From top to bottom, Sticky Fingers is the Stones’ greatest album. (Exile on Main St. has more great music, but the batting average isn’t quite as high on that double album.) All superb LPs deserve a perfect closer, and “Moonlight Mile” qualifies. It’s one of the Stones’ most ambitious musical forays, which is interesting because Keith Richards is nowhere to be found on the track.

Instead, it’s mostly Mick Taylor’s exotic guitar, Charlie Watts’ exquisite touch on drums, and Mick Jagger’s dreamy vocals. I am sleeping under strange, strange skies, Jagger sings. “Moonlight Mile” takes the rock-star-on the-road theme and takes it to an existential level. This song doesn’t get as much love as some of the more famous tracks on that record, but it certainly deserves it.

2. “Memory Motel” (from the album Black and Blue, 1976)

Black and Blue often gets overlooked among Stones albums, in part because they used it as an excuse to audition new guitarists to replace the departed Mick Taylor. (Ronnie Wood won the gig.) Yet it’s a great record, buoyed by a couple of standout ballads. In addition to the hit single “Fool to Cry,” there’s “Memory Motel,” a song where Mick Jagger moans over plinking keyboards about both the girl who got away and the rough life he has to endure on the road without her.

Keith Richards chips in with vocals that attest to how special that wayward girl was, as well. The harmonies are among the most luscious the group has ever produced, and the falsetto “sha-la-la” refrains are simply impossible to resist.

1. ”Waiting on a Friend” (from the album Tattoo You, 1981)

Like the rest of Tattoo You, “Waiting on a Friend” was an old track (circa early ‘70s) given a fresh polish by the Stones in the studio for the album. It serves as the closing song, and it’s a bit different from the typical slow song that pines for a romantic relationship.

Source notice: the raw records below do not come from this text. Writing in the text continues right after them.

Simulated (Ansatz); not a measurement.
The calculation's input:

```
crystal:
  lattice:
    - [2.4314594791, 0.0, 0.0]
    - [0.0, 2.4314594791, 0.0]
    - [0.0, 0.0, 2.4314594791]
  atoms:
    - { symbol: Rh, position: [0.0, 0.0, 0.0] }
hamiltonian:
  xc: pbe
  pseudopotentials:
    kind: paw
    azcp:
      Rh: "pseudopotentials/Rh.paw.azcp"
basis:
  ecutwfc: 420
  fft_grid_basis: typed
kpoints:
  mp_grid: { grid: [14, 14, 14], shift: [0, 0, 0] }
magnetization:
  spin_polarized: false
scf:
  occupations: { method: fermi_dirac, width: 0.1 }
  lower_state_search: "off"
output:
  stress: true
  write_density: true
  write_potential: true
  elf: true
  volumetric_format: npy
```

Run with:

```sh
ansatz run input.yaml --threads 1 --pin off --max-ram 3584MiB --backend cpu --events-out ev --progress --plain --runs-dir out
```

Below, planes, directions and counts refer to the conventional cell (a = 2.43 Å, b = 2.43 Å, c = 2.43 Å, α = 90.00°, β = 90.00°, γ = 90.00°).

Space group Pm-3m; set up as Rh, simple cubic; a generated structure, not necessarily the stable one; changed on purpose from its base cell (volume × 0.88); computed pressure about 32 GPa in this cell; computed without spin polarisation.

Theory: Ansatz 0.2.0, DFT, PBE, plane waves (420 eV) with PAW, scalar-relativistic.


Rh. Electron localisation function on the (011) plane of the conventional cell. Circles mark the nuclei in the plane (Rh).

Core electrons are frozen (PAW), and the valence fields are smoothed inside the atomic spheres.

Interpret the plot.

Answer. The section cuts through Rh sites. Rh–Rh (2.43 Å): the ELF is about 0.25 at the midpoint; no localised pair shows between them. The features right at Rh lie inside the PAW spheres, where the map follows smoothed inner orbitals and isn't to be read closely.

Instead, over languid guitar and a slinky beat, Mick Jagger tells us what he really wants: I’m not waiting on a lady / I’m just waiting on a friend. In the instrumental runout, jazz legend Sonny Rollins is given free rein to blow all the bad vibes away with his saxophone work. Even if, in reality, they weren’t always getting along, this song, along with its sweet video, can make you believe that the Stones were buddies first, bandmates second.